It is a good deal closer to “The Lawrence Welk Show” than it is to the Grand Ole Opry. So be it. The audience gave it a standing ovation, which is the norm in Tidewater.

The Virginia Stage Company opened its 39th season with a crowd-pleaser.

As long as it is singing, “Ring of Fire” can pass – from vintage country to rockabilly, rock ’n’ roll, sorrowful ballads and gentle songs of love and deep faith. There are over 30 songs, though not all the music was composed by Cash. This is not a one-man show. The supporting cast has a surprisingly prominent, and sometimes grating, presence.

They are types rather than characters. Emily Mikesell serves as the matronly one . She, more than some others, suffers from uneven microphoning, but soars best with “Get Rhythm,” which, with her fiddling too, makes her welcome.

Gill Braswell is the requisite bearded, gritty one who does “Delia’s Gone,” a number about a former love whom the song’s narrator shot. Sean Powell has personality galore but is saddled with “Cocaine Blues” and “Straight A’s in Love.”

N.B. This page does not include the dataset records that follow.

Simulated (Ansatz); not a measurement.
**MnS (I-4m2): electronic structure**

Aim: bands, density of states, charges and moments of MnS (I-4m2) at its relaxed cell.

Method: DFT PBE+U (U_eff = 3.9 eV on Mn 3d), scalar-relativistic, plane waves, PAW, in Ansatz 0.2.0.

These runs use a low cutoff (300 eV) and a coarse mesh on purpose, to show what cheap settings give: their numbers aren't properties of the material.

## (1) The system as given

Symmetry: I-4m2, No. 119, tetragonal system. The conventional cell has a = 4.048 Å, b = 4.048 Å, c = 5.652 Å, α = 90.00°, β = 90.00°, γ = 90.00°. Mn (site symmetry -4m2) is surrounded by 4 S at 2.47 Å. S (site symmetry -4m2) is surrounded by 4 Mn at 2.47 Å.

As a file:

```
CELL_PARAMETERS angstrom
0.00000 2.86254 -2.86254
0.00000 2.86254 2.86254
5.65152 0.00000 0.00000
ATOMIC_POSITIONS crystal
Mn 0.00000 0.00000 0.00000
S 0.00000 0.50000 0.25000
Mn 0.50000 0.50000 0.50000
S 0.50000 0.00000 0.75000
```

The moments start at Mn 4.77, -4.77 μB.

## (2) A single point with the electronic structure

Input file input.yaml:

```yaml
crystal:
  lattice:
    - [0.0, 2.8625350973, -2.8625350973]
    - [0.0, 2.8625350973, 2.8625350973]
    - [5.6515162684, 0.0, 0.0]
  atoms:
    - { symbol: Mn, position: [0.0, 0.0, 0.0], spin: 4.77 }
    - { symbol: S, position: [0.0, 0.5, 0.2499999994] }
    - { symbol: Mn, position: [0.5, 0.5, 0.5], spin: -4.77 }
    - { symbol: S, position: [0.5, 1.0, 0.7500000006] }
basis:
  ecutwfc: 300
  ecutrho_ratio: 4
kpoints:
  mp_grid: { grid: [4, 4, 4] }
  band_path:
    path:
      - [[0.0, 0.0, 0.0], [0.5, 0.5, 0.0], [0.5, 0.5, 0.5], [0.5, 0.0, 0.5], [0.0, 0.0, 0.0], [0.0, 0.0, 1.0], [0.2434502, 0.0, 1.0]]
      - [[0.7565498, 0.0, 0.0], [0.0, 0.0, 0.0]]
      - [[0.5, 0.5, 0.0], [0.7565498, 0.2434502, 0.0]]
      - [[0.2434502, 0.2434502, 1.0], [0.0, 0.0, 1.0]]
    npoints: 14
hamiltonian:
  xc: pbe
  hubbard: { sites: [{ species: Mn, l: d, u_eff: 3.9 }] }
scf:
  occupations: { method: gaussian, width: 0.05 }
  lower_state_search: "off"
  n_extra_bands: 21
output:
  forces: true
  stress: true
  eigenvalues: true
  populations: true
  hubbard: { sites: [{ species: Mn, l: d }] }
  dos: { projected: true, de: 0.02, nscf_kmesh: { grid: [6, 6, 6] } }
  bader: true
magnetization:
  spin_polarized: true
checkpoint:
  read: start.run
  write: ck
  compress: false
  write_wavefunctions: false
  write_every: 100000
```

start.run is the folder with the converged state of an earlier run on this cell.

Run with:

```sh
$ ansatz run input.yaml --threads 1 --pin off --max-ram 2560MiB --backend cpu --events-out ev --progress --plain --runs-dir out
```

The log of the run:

They play a number of string instruments, including an autoharp, along with the washtub and a refreshing moment of trumpet. (More brass might have helped.)

But a show that doesn’t have Cash himself sing “A Boy Named Sue” is taking chances. The novelty song is assigned, mostly, to the supporting voices.

The show stands or falls on the ability of Ben Hope to simulate Cash. There are moments when he hits it, but he mostly cops out with an approach familiar from other “juke box” shows: They are determined not to do an imitation but to capture the “essence” of the subject. Convenient.

Nostalgia helps a great deal. Hope wears the requisite black, but he is mostly sunny. I never, for a moment, believed this person would have killed a man in Reno “just to watch him die.” Hope has made something of a career out of these gigs – having also tackled, onstage, Elvis, George Jones, Woody Guthrie and Buddy Holly.

I first saw this show in 2006 on Broadway, where it ran only a few weeks. The present version is better because much of the excess has been cut, including a second actor who played the young Johnny.

Dramatically, it is a hodgepodge of bits that leave you knowing no more than when you entered. The traumas of Cash’s life are touched on in passing. His jail time is mentioned, but the charges are passed over.

The aim seems to be to program a song for each trauma. Johnny getting his hormones going results in “Straight A’s in Love.” Drug addiction queues up “Sunday Morning Coming Down.” Further addictive tragedies get mere mention.

The death of his brother in a saw mill accident lends weight to the first act, which suffers from a malady common in this type of show: The hit songs don’t come until the second act. Until then, we get novelties like “Flushed From the Bathroom of Your Heart” and “Dirty Old Egg-Suckin’ Dog.”

Katie Barton, who is the real-life bride of actor Hope, serves well as June Carter Cash, particularly in that she does not become overly cute. (It must have been tempting). She hits spot-on in the late numbers when she appears onstage with her star husband . It’s an effective counterpoint: the “good” woman taming the “wild” man. June died four months before Johnny, an event marked only by a sad song near the end.

Chronologically, this musical is all over the place. It’s not so much theater as it is a side act at an amusement park. But the songs are there, and no one has to think.

The new season at VSC is a varied one and includes the challenging Pulitzer Prize-winning drama “Disgraced.”

In the meantime, this is the foot-stompin’ diversion it is meant to be. It is likely to deliver more of the cash than the Cash.